Lakers' Top Trade Priorities Entering 2022December 30, 2021
Lakers' Top Trade Priorities Entering 2022
The Los Angeles Lakers might be the biggest disappointment of the 2021-22 NBA season.
Dubbed preseason favorites in the Western Conference by oddsmakers, they instead find themselves seventh in the conference standings—and arguably lucky they don't rank even lower, since they're a game under .500 through 35 contests.
Normally, a disappointment of this magnitude might lead to a flurry of trade activity, but that probably isn't in the cards for the Lakers. They're light on both trade chips and movable, significant contracts, especially if they aren't interested (as they shouldn't be) in the nuclear option of an Anthony Davis megadeal.
Having said that, the Lakers are surely on the hunt for upgrades, and they should have enough pieces to get something done. When vice president of basketball operations Rob Pelinka maps out his trade plans, the following three areas should be primary points of focus.
Last season, the Lakers had the league's most efficient defense. Entering Wednesday, they've dropped to 12th in the category. What happened?
"They're old, and they can't stay in front of anyone," a rival assistant coach told Dan Woike of the Los Angeles Times.
L.A.'s offseason overhaul had a clear focus on the offensive end, and its defense is paying the price. With Alex Caruso, Kentavious Caldwell-Pope and Kyle Kuzma hooping elsewhere, the Lakers' top perimeter defender is now...well-past-his-prime Avery Bradley? Thirty-seven-year-old LeBron James? Out-of-the-rotation Kent Bazemore? Still-figuring-it-out Talen Horton-Tucker?
There's just not much to be excited about here, regardless if you're talking point-of-attack stoppers or wing defenders. The Lakers desperately need an upgrade, which explains their (wildly ambitious) reported interest in Jerami Grant and Ben Simmons, per The Athletic's Shams Charania.
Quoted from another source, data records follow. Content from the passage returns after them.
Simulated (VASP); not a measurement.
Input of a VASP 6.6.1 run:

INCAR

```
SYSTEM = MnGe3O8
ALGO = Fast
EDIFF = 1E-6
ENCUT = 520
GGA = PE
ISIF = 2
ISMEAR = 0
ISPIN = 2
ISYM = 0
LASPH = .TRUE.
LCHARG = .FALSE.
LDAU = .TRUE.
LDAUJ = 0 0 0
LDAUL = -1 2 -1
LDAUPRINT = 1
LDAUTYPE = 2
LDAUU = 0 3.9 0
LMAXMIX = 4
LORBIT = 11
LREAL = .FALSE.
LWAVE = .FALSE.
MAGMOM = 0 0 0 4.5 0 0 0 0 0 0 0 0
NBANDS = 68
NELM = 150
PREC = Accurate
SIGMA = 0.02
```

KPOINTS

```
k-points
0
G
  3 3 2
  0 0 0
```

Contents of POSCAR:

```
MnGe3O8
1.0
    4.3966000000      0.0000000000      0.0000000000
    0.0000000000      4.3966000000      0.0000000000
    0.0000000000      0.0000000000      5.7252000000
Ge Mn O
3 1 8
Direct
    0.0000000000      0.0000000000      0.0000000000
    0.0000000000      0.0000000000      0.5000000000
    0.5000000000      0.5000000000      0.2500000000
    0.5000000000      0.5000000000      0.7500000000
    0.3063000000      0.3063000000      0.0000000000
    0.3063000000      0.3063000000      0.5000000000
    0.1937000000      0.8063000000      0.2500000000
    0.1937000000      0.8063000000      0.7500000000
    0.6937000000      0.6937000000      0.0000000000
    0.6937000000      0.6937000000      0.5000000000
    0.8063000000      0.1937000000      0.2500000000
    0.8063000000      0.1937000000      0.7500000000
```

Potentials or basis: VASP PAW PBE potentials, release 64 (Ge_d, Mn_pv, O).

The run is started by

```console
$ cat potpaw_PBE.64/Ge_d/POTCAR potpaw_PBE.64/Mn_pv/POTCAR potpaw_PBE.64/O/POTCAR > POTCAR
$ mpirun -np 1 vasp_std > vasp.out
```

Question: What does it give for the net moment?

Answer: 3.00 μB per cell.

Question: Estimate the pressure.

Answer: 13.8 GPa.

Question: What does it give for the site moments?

The Lakers have never surrounded James with the level of shooting he thrived with on the Miami Heat and Cleveland Cavaliers. In fact, their offseason move to add Russell Westbrook basically sent them the opposite direction.
They have a few shooting threats—Carmelo Anthony, Wayne Ellington, Malik Monk—but they all come attached with deficiencies that limit their playing time. Anthony and Ellington are offensive specialists. Monk has an unpredictable streakiness in all layers of his game.
Remove those three from the equation, and defenses just don't have much to worry about with L.A.'s long-range attack. James is adequate. Westbrook is below-average. Davis is basically a non-shooter at this point. Avery Bradley and Austin Reaves have decent percentages, but both lack volume.
Collectively, the Lakers land among the league's bottom-half in threes, three-point attempts and three-point percentage.
Give any team the Lakers' level of injury and illness issues, and it would surely expose some problems with depth.
But L.A. didn't need this run of misfortune to know it was light on forwards.
If Davis' playoff minutes will come mostly at center, as they usually do, there are effectively three forwards on the roster: James, Anthony and Trevor Ariza. The latter is the youngest of that trio at 36 years old.
Giving this group another usable player—preferably one who defends—should be an obvious move, if for no other reason than to have an insurance policy behind three late-30-somethings. Staying in the frontcourt, a floor-spacing center should land somewhere on the wish list to give head coach Frank Vogel more flexibility with his lineups.